Yeah I love the mountains , specially in the winter, when the sane folks stay at home ..
And I love the buzz when I have been places I probably shouldn't on days I probably shouldn't and got to the top .. :thumbup:
A group of mountains that are over a certain height, named Munro's after the bloke who listed them, and measured them? (god knows) imagine naming a mountain range after yourself? I felt a sense of entitlement when it was decided that my boy would have my first name as his middle name....
I did Jordi . A quick look on my Munro app and its the most Northerly .
I have done the most Northerly , Westerly , Southerly , highest twice (dont bother, but you will.. Ben Nevis ) 2nd highest Ben Macdui , failed on Ben Lawers recently (6th highest), got in real trouble on the three sisters in Glen Coe (near Jimmy Savilles house )
I went up on my own , decent hike , no real path nearer the top , more rocky .
The cloud came down when I was close to the top , once again , always respect the mountains.
Very quiet part of Scotland , I usually keep away from the NC 500 but can see the draw.
Enjoy , make sure you are walking fit , its hard going.:thumbup:
I bought a car from Sinclair in East Tyndall Street and the salesman was giving me the "fella/bro/buddy" treatment all the time, and I thought it made him look daft, particularly as I wasn't communicating with him in that manner.
I couldn't take to him at all. This was about two years ago, but that was the last time I felt properly irritated by that approach.

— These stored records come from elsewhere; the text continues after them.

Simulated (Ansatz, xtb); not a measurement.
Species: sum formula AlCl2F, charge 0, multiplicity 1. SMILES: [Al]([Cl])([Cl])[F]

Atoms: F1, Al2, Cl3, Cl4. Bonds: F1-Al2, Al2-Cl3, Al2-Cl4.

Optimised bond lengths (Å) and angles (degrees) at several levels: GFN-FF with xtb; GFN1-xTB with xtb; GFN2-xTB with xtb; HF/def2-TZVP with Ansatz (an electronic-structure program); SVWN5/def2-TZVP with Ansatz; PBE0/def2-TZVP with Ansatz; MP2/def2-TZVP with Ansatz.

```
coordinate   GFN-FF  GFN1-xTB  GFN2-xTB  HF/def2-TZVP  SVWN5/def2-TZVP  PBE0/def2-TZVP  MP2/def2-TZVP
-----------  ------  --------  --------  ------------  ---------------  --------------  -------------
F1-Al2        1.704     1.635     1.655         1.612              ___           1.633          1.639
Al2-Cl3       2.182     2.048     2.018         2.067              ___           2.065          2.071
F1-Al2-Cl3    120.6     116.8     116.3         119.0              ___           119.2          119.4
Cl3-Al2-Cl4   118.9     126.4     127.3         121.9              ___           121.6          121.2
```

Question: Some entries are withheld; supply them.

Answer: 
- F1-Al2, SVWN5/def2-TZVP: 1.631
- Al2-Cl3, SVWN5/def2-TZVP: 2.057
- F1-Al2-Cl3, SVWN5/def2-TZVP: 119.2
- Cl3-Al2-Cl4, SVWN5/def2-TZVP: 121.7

my cousin is from Yeovil and they use "mate" a fair bit there. ...... could have come from there too ....
I like butt too. occasionally comes out . I remember speaking to a quite a young person (I the early naughties) from the heads of the valleys in a bar in Cardiff and he seemed to be from another world again ..... he was very pleasant and used my "butty" to talk about his friend .....which I think is another level again .
Jesus I use mate on pretty much everybody, genuinely had no idea some people don't like it :getscoat:
For my sins I lived in Staffordshire for a couple of years. I couldn’t get used to being called Ducks by everyone!
I don’t know how or why it started but I’ve got into the habit of calling everyone (males) ‘buddy’ with the occasional ‘chief’ thrown in. Am I going to hell?
What about when you’re in company and you can’t for the life of you you can’t remember one of the group’s names (it’s John). You’re willing someone to mention it, but conversations are endless until that magic moment someone does. Then, as if you knew all along, you finish every sentence, and every sentence, despite the others is directed at him, with ‘John’.
I have to agree.
It is meaningless and repetitive.
Must be hard though if you are called Dave…….. your name is really Rodney!
I don't think there's any shame in not remembering names from 20 years ago.
In such circumstances, I greet them by extending my hand towards them, pointing my index finger, and raising my eyebrows in the hope to elicit their name.
My wife gets a bit pissed off when I do this whenever I'm at her family gatherings! :hehe:
Indeed.
Spare me some sympathy that I'm always sat on a 'men's only table' for family gathering dinners.
All of them are chain-smokers, they all drink báijiǔ (super strong Chinese alcohol), and none of them can speak a word of English (my spoken Chinese is poor).
I usually find myself staring at the floor or looking at ccmb.co.uk on my phone. :hehe:
Is it OK to say "cheers drive"? I still say that to Uber and yellow cab drivers.
I can't do them, they bore me to death. Full of old pissheads harping on about their youth, ****ing Elvis, Tom Jones etc, they all think that they're entertaining and funny once they've had a drink, and at least one female starts crying around 11pm. Thankfully they're starting to drop off now.......
Don’t be put off by a few cantankerous old men on this message board. It’s a term of endearment and used to be friendly. Don’t see the problem with it unless someone using it in a really over the top style or patronising.
Mate, buddy, butty, butt, fella, I use them all depending on the person. Age and where they are from are 2 categories I would normally assess before choosing which one to use.
Haven’t heard the word “son” used in this thread yet, maybe that’s a Merthyr thing. Pronounced “Alright Saan”. Followed by “Whas happening”.
Alright Muk is another - short for mukker (mate)
I love the old vernacular version of 'mate' in deepest Somerset e.g. 'mucker' (and with a rolled 'r') and the longer form, 'me old mucker'.
I love 'Look at ee' (which can also mean look at it), the use of the word 'dimpsey' for twilight
'In the first football match I ever played in down here, our team captain looked at his damaged boot after the game and declared that 'Ee be buggered' (with the rhotic 'r' included, of course).
P S. The word 'daps' is also used in Somerset (and originates from Gloucester, I believe).
I have never heard it in my years living in Taunton, Chard and Bridgwater and various village in this vicinity. In fact, I have never heard it in conversation anywhere. It may therefore be Bristolian or from that neck of the woods.
For those who speak some German, it may be of interest the use of the word 'bist' can be heard (and in the same context as in German) in the Bristol area amongs the rural oldies, I understand.
What’s happened to initial greetings? Always used to be ‘Hiya’ or in Cardiff ‘Aw rye’ ( our version of Alright). ‘Hey’ seems to be creeping in, years ago if someone greeted you with a ‘Hey’, the reply was normally, ‘That’s what ‘orses eat’.